Would Legal Prostitution Better Protect Prostitutes from Violence?



PRO (yes)

Sex Workers Outreach Project-USA (SWOP), in the "Our Values: Sex Work Is Work" section of its website, swopusa.org (accessed Jan. 3, 2018), wrote:

"We maintain that consent and the upholding of individual rights are key differentiators between sex work and sexual assault, and we reject the notion that sex work is inherently linked to violence...

The presence of sex workers in social movements, the visibility of sex workers in communities of all kinds, and societal awareness of sex worker rights as fundamental to human rights in no way perpetuate violence, sexual assault, slavery and trafficking in persons. We believe that when sex work is decriminalized, and when sex workers do not suffer from stigma and discrimination, issues of abuse in the sex trade can be better identified, addressed and nullified."

Jan. 3, 2018 - Sex Workers Outreach Project - USA (SWOP) 



Stephen Kastoryano, PhD, Assistant Professor in Empirical Econometrics at the University of Mannheim (Germany), et al., in an Apr. 19, 2017 Cato Institute Research Brief titled "Street Prostitution Zones and Crime," available from cato.org, wrote:

"The Netherlands holds a long tradition of regulated tolerance toward prostitution. Besides the well-known window prostitution in red-light districts, the Dutch government also regulates other parts of the sex industry...
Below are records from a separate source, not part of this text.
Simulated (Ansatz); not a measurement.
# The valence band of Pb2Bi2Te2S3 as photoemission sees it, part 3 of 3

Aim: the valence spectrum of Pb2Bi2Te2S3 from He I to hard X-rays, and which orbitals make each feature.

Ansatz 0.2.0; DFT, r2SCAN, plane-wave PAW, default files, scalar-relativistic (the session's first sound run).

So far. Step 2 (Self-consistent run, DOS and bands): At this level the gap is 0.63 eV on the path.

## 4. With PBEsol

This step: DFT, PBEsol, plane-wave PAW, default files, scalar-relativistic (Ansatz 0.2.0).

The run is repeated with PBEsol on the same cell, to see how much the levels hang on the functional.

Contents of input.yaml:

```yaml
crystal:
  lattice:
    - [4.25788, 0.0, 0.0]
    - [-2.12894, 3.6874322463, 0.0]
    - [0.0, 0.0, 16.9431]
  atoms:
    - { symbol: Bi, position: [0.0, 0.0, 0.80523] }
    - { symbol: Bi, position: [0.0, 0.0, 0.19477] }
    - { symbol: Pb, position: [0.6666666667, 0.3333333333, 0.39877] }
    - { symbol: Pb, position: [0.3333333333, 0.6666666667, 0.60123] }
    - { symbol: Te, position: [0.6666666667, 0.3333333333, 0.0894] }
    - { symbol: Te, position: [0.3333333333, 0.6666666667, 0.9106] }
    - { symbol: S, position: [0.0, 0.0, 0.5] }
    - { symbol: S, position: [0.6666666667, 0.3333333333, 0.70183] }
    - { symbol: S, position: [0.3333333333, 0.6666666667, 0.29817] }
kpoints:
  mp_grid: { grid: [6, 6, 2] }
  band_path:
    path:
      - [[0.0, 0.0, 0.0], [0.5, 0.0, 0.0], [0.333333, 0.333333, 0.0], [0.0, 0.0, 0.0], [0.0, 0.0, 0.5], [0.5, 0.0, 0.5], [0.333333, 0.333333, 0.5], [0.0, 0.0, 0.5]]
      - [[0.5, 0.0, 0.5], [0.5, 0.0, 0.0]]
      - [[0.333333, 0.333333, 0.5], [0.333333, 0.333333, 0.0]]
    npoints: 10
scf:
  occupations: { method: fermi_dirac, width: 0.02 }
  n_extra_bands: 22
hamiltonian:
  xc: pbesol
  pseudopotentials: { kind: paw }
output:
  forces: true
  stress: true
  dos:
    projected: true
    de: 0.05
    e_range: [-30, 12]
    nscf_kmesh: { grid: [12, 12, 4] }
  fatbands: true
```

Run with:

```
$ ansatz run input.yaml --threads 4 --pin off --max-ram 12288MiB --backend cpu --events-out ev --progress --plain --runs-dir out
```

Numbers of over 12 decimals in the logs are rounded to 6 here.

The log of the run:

Our empirical results show that opening a tippelzone [designated legal street prostitution zone in the Netherlands] reduces sexual abuse and rape. These results are mainly driven by a 30–40 percent reduction in the first two years after opening the tippelzone. For tippelzones with a licensing system, we additionally find long-term decreases in sexual assault and a 25 percent decrease in drug-related crime, which persists in the medium to long run."

Apr. 19, 2017 - Stephen Kastoryano, PhD 



Alison Bass, MLA, Assistant Professor of Journalism at West Virginia University, in her 2015 book titled Getting Screwed, Sex Workers and the Law, wrote:

"While antiprostitution laws have done little to stem the thriving industry in recreational sex, they exact a high price on public health and safety. Although violence is not intrinsic to the sex trade... many sex workers fear getting arrested if they report violent clients or exploitative pimps. Hence, criminalization allows killers and others to prey on women with impunity. Predators target prostitutes precisely because they are less likely to go to the police, and nonprostitutes are victimized as well when killers go unchecked...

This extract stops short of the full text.